Throughout my career, I have had the opportunity to drive and be part of DevOps implementation projects in several organizations of varying sizes (enterprises, tech startups) and at different levels of IT maturity. I have witnessed success stories and observed a lot more failures.
In this article, I would like to share my retrospective view of what I think are the critical ingredients required for a successful and sustainable implementation of DevOps. I would like to emphasize the sustainability aspect here because while it is challenging to have DevOps implemented successfully in an organization, it is much harder to sustain them when you lack any of the key factors that I am about to discuss. Each of these factors deserves an article on their own which I am hoping to deep-dive into each of them in my next articles to come.
Now, let’s dive right in!
You must have achieved a high level of immutability on your IT services as a whole, in which the state can only be altered in an automated fashion without any direct human intervention. There is no business of tinkering with services after it has been provisioned, rather you will focus on tearing it down and rebuilding them with new configurations.
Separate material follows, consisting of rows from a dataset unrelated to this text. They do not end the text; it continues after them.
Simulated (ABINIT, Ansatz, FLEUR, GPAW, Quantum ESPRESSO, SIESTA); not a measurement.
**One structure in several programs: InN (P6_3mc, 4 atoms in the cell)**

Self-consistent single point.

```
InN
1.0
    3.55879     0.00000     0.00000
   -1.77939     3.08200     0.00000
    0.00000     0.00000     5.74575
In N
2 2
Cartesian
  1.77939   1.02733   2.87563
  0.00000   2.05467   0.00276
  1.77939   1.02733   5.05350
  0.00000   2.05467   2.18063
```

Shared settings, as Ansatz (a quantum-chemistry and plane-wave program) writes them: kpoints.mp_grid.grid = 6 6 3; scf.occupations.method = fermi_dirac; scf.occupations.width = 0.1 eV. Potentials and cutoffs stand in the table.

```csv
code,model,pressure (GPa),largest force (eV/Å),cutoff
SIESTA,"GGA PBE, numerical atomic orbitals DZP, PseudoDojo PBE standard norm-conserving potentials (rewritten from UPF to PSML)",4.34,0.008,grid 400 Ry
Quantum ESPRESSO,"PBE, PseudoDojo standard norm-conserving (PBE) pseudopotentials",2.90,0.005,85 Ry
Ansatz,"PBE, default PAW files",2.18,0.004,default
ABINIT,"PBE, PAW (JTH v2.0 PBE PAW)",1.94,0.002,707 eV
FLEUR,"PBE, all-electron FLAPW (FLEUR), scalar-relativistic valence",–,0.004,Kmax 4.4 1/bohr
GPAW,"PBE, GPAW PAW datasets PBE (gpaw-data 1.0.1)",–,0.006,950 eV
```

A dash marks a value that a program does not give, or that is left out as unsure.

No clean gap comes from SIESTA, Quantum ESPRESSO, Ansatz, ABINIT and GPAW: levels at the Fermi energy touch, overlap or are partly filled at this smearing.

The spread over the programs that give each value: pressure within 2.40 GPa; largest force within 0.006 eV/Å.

You have in place a set of defined automated processes to interact with your infrastructure, and there are no exceptions to the rule. For efficiency, you also have standardized deployment patterns and a set of infrastructure templates (as code) ready to be provisioned such as operating systems and the baseline configurations.
You have the means to audit and trace every change that takes place. In other words, when things change in your production environment, for instance, everyone in the team knows of how, who, and when that change was executed. Ideally, the role of DevOps engineers should only be to build facilities for the development team to self-serve deployments themselves. Having highly regulated and controlled access to target infrastructure is critical in ensuring high levels of certainty and integrity.
In the domain of Infrastructure as Code (IAC), we have many capable platforms in the market and one of them is Terraform. My colleague, Fajri wrote an interesting article on getting started with Terraform.
We often come across this statement: “You can’t improve what you can’t measure”. You must have in place effective ways of monitoring important metrics generated by your tools and services that your team has deployed. In addition to that, you also have made these data easily accessible to everyone in the team by presenting them visually as much as possible, thus increasing the level of observability. This is usually done in the form of dashboards composed of various charts that better facilitate the consumption of the data collected by your monitoring tools.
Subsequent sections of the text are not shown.